After rinsing, combine the quinoa with vegetable broth and cook on the stove.  In the meantime..... Saute your onions in a little oil (and butter according to the recipe).

HERE is where you need to pay attention!!!  After the onions are softened it says to add the rest of the ingredients, which includes slivered, toasted almonds.  So I didn't have toasted ones, I had raw almonds, and so I decided to just cut up my almonds and toss them in WITH the onion at the end.  Worked out perfectly!!

After the onion and almonds are sauteed, add the kale and dried cranberries.  Trust me, this is good stuff.

When the quinoa is ready, toss that in as well.  Stir it up, and have it warm for when the Sweet Potatoes are done.


This was divine and REALLY pretty.  I found that it reheats really well at work for lunch too!  WINNER here.  YUM

Something about the crunch of the almonds and the sweet of the cranberries melds with the rich sweet potato and slight texture of the quinoa......

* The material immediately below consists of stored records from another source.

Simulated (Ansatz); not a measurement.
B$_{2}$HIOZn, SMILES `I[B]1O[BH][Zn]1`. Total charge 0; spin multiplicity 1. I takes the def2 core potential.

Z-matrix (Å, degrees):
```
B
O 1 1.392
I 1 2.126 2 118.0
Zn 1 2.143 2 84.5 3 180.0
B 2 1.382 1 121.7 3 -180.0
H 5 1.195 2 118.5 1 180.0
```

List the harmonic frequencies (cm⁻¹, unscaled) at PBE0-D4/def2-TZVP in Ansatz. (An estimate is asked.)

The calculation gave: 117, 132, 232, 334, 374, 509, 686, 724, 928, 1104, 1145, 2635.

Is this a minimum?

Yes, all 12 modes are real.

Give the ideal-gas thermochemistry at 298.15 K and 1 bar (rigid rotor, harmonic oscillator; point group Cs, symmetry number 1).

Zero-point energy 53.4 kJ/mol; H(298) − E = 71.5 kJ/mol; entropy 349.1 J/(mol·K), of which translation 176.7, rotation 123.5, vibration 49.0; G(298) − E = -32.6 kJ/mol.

Quinoa Stuffed Sweet Potatoes
Serves 8
What you'll need:
4 sweet potatoes
1 cup quinoa
2 cups vegetable broth
1 tbsp. butter 
1 tbsp. olive oil
1 small onion, diced
2 cups kale, broken into 1 inch pieces (I used more than 2 cups)
1/2 cup toasted slivered almonds (I used chopped, raw almonds)
1/4 cup (plus) dried cranberries
salt and pepper
What you'll do:
Bake the sweet potatoes in a 350 degree oven for 1 hours or until fork tender.  While
they are cooking, make your filling.  Cook the quinoa (use prerinsed or be sure to rinse the quinoa a few times) in the vegetable broth.  And while
that is cooking, saute the onion in the butter and olive oil with a pinch of salt until soft. (Here is where I put in the almonds, about 1 - 2 minutes before adding the rest of the ingredients)
Add in the kale, almonds, and cranberries and saute until the kale is soft, about 3
minutes.  Add the finished quinoa to the frying pan and mix together.

Top a halved sweet potato.  

Approximate calorie count:
250 calories for the full cup of topping, and about 150 calories for the sweet potato.

This was a fantastic find!!  YAY

And it definitely gives me a little lunch-time joy!